If you hunger for a lot more email than you're currently getting, I strongly recommend doing something as quixotic as declaring the independence of cyberspace.
Since February 8th, when I generated a polemic demanding the governments of the world leave us alone and emailed it to about 50 friends, it has self-reproduced across cyberspace like kudzu, prompting as many as 300 responses a day, some of them from places I didn't even know had electricity, let alone electronic mail. Most of this vast virtual echo - say, 95% - has been hyperinflative to the ego. If I wanted to believe that I were the reincarnation of Thomas Jefferson, there would be plenty of evidence here. But unfortunately - or fortunately, depending on how you feel about humility - most of the best-written bits of correspondence were from folks who found my actions anything but Jeffersonian. I have been e-reamed by some of the best.
There are those who basically agree with me but think that it's premature to start poking the Beast now. Their general drift is something like, "Shut up. We don't want them to know we're here until there are enough of us to stand up and fight." I'm not much persuaded by this. They've already attacked. We can no more pretend we don't exist than the defenders of the Alamo could simply refuse to answer the door when Santa Ana came knocking with his 5,000.
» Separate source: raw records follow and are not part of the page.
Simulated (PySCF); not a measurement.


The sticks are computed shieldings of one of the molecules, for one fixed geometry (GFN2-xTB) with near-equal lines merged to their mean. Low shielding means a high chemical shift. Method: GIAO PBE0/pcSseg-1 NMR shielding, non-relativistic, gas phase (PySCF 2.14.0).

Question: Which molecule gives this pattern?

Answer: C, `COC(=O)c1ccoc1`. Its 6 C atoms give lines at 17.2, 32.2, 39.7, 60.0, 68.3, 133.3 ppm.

Many claim we don't exist. They believe there is no collective "sense of the wired self". We are about as much a community, they claim, as are people with electricity in their homes. I can't refute this directly, but there does seem to be a Net culture, manifestations of which can be found everywhere in this magazine.
Then there are the folks who are doing far too well under the existing paradigm to want to fix it much. These are successful lawyers, businessmen and government officials of one sort or another who wish to make cyberspace resemble the terrestrial world that already works for them.
Some are plain jealous. I've seen this sort of internecine treachery manifested among the well-intentioned all my life. They often reserve their worst invective for those with whom they essentially agree save for some ideological colouration. Something about the sense of impotence one feels stacked up against the Big Ugly encourages us to attack one another instead. There, certainly, we stand a better chance of scoring a quick victory.
One criticism often levied is that my rhetoric was unnecessarily insulting and alienating. There is some truth to this. Generally, I find reasoning with the opposition will get you further. But sometimes the opposition doesn't know you exist. Sometimes you have to shout.
The most interesting criticisms come from those who took issue with my distinction between virtual and physical worlds. As one disgusted critic, David Bennahum, put it, "Will we deal with the real world or retreat into our own private delusion - one which places cyberspace above and beyond the realities of the physical world ?" There was a lot of that. Much of it came attached to accusations about drugs, '60s utopianism and other weaknesses a songwriter for the Grateful Dead might be presumed to possess. But I like the realities of the physical world. Prefer them, in fact. And it's certain that whether I like them or not, the realities of the physical world will always be with us. There will always be bodies starving, bodies in prison, bodies dancing.
Cyberspace is no more separate from the realities of the physical world than the mind is unrelated to the body. Indeed, the relationship between the social space that exists in, say, Manhattan and the social space that exists in cyberspace is precisely the relationship between mind and body.
Action is what the body does, over which physical authority may be exercised. In cyberspace, I might threaten to kill you. In New York, I can slit your throat.
This is why I said in my declaration that "we must declare our virtual selves immune to your sovereignty, even as we continue to consent to your rule over our bodies." I'm not seeking to evade legal responsibility for our physical actions. But rendering the depiction of crimes criminal is an effort to extend government authority beyond the physical and into the mental.
I've never felt anybody's thoughts should be under the control of government. I favour it even less now that any government on the planet can seek to confine the entire human conversation within its own local cultural norms. Looking back over my declaration now, I can see things I might have said more temperately - or not said at all. But I'm not sorry I did it. It continues to grow and foment discussion. Even if I wanted to, there isn't much I can do to call it back. It's as free and wild as I hope cyberspace will always remain.